Artist Statement
ICE STORM 2010

I am interested in beauty, but I mistrust it. Instead, I look for beauty that exists in tension with the materials or the circumstances that invent it.

It is impossible to be faithful to any medium. Typically, I make art out of materials for which I feel a heartfelt attraction, privileging goods and techniques that answer the needs of the work. This has resulted in sculpture and installations produced in a range of materials, including silk flowers, artificial hair, wire, or cast resin.

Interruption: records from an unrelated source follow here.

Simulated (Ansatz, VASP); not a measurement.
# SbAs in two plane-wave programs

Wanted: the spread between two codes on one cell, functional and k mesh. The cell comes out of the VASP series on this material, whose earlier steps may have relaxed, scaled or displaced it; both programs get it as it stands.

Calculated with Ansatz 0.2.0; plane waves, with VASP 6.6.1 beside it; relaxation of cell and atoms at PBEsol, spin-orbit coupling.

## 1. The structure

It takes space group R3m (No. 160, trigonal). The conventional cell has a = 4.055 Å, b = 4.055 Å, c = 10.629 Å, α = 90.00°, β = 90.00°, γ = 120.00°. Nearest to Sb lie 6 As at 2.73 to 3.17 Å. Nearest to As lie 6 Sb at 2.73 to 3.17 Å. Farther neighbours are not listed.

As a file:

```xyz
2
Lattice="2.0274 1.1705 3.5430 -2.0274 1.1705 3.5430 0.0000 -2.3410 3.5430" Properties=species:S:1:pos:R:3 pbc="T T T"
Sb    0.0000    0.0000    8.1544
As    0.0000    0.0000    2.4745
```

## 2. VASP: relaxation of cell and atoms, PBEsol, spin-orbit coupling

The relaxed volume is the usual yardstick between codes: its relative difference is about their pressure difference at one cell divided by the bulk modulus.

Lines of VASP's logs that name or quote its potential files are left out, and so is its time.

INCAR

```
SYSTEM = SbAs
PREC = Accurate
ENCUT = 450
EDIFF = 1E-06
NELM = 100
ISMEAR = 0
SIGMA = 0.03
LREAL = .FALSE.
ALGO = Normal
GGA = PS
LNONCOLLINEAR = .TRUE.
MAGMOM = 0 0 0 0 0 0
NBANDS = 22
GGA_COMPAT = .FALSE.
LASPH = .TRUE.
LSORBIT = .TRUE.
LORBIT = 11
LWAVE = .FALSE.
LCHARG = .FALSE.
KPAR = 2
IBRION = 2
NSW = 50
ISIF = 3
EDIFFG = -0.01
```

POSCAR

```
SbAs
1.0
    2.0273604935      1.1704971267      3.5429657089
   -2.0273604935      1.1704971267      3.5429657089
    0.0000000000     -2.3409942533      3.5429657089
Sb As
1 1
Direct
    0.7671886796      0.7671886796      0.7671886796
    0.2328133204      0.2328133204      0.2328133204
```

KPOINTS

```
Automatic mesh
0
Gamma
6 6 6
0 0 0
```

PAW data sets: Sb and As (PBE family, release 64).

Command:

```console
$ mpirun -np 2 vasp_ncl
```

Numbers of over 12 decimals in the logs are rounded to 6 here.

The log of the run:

This body of work is a meditation upon themes of an alternate nature, one that is created in the mind as a reassurance against the inevitability of death. In this controllable world, I can prevent icicles from melting, create larger than life snowflakes in preposterous configurations, and freeze flowers as they bloom. In the fantasy of artificiality, the fleeting moment is held in stasis and death is denied.
 
One installation is comprised entirely of over 120 suspended clear, cast resin icicles whose sharp tips dangle precariously above the viewer’s head. The work attempts to mix retinal delight with a sense of dread.  The image of the icicle was taken from a vivid dream I had of my mother shortly after her death. We met together outside of my family house, where the landscape was covered with icicles. I grew anxious as I realized the melting ice symbolized the limit of our time together, and soon both she, and the icicles were gone. 
 
Another major body of work is comprised of faceted clouds of snowflakes. Each snowflake was cast individually and then assembled into complex formations to create both freestanding snowdrifts and creeping formations. The compositions suggest an exaggerated fantasy of nature where the viewer can behold the individual beauty of each flake in sharp focus and keep it there without fear of it melting and slipping away.

The installation Silver Field was created from thousands of silver and clear cast resin flowers, that spread organically across the walls. Flower forms have dominated much of my sculpture over the past few years because of their relationship to memorials. Here, I use the flowers to honor my mother’s memory, and the gardens we created together that have now long withered.